Messages, Ports, Guardians and Processes

James L. Peterson

DSG Note 25 MIT Laboratory for Computer Sciences
545 Technology Square
Cambridge, MA 02139

1 November 1978

Guardians have been defined as a local collection of processes and data. Hence we could expect a guardian definition to be similar to the following:

	guardian <heading>;
	<local data and data abstractions>;
		<process 1>;
		<process 2>;
		    ...
		<process 3>;
	end guardian;

From this definition, it is obvious that the active components of a guardian are its processes. Hence it is the processes which send and receive messages, and not the guardian. Therefore, we concentrate on messages, ports and processes in the remainder of this note.

Ports and Messages

The message system allows a process to send a message and another process to receive it. There are several ways that this is possible. One way is to send the message directly from one process (A) to the other process (B). In this case process A would execute a statement like:

	send to B message M;

Process B would include:

	declare X: process_name;
	...
	receive message M from X
	if X=A then ...

The major problem here is that the process A must send a message directly to another process requiring knowledge of B's name; it is also difficult to provide multiple channels of communication between processes.

In this scheme a message is sent to a passive message queueing station (the port), and stored in this system space until it is received by a process. Notice that by associating exactly one port with each process, the previous system of direct messages results. A direct message is sent to a specific process by sending to the (unique) port associated with that process. The more general port mechanism decouples the message queueing station (the port) from the process, introducing a new system concept and the overhead of creating and maintaining ports in exchange for the additional convenience in the structuring of applications. There is no added power in this approach since dummy processes can be created to simulate ports in the direct message system.

Ports introduce an extra level of indirection to the message system. A sending process no longer needs to know what process (or processes) may work on a message, only the name of the port to which the message should be sent.

	send message M to port P;

The receiver now has additional flexibility since it can receive messages from multiple ports.

	receive message M1 from port Q;
	...
	receive  message M2 from port P;

Similarly two (or more) processes may attempt to receive from the same port, allowing the existence of multiple consumers or servers for messages.

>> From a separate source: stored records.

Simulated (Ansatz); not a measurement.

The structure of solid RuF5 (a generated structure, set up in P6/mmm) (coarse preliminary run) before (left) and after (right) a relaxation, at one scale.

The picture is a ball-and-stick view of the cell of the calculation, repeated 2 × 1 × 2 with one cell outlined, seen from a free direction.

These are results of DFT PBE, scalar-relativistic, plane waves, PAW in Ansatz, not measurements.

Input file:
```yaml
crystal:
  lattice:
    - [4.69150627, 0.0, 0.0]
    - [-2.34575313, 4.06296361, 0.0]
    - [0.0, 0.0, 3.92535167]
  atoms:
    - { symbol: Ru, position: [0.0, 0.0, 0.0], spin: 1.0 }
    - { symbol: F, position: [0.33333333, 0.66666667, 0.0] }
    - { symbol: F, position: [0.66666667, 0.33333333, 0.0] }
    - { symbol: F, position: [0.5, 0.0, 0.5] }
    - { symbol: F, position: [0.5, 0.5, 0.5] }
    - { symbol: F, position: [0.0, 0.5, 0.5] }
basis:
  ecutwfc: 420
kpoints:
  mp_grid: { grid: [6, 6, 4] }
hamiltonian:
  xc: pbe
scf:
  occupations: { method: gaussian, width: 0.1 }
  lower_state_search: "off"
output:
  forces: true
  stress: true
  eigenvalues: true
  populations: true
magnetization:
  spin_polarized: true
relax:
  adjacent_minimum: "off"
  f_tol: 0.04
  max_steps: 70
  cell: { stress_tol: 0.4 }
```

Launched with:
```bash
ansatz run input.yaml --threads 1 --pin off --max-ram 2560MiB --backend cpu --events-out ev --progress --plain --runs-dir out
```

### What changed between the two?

The port construct is a data structure of two lists: a list of messages which have been sent, but not yet received, and a list of processes which are attempting to receive messages (if there are no messages to be delivered). (Note that at least one of these lists is empty at any given time.) Five basic operations on the port construct are possible:

port$create: create a port with empty lists and return its name (see the discussion of port and message typing below).
port$send: if there is a process waiting for a message, copy the message to the waiting process, remove it from the list, and restart it; if no process is waiting, add this new message to the list of messages.
port$receive: if there is a message waiting, copy it, remove it from the list and continue; otherwise add this process to the list of waiting processes and wait.
port$empty: return true if no messages are waiting in the port, false if messages are waiting.
port$delete: delete the named port; all further references to this port will raise an exception: "nonexistent port".

The port$empty operation is included for completeness, but we suggest that it neither be implemented nor used, since it can lead to race conditions and busy waiting.

Messages are objects. As such, they have a type. Similarly, a port has an associated type. The type of a message in a send or receive must be included in the type of the port. This is in line with the strong-type nature of CLU and other modern languages. This leads to a need to declare the type of the port; this type is a parameter to the port$create operation.

	p:  port[string];
	q:  port[int];

	...

	p := port[string]$create();
	q := port[int]$create();

	...

	send "X01 TIME" to p;
	send 10 to q;

The use of the one-of construct allows multiple (discriminated) types of messages to be sent through a port.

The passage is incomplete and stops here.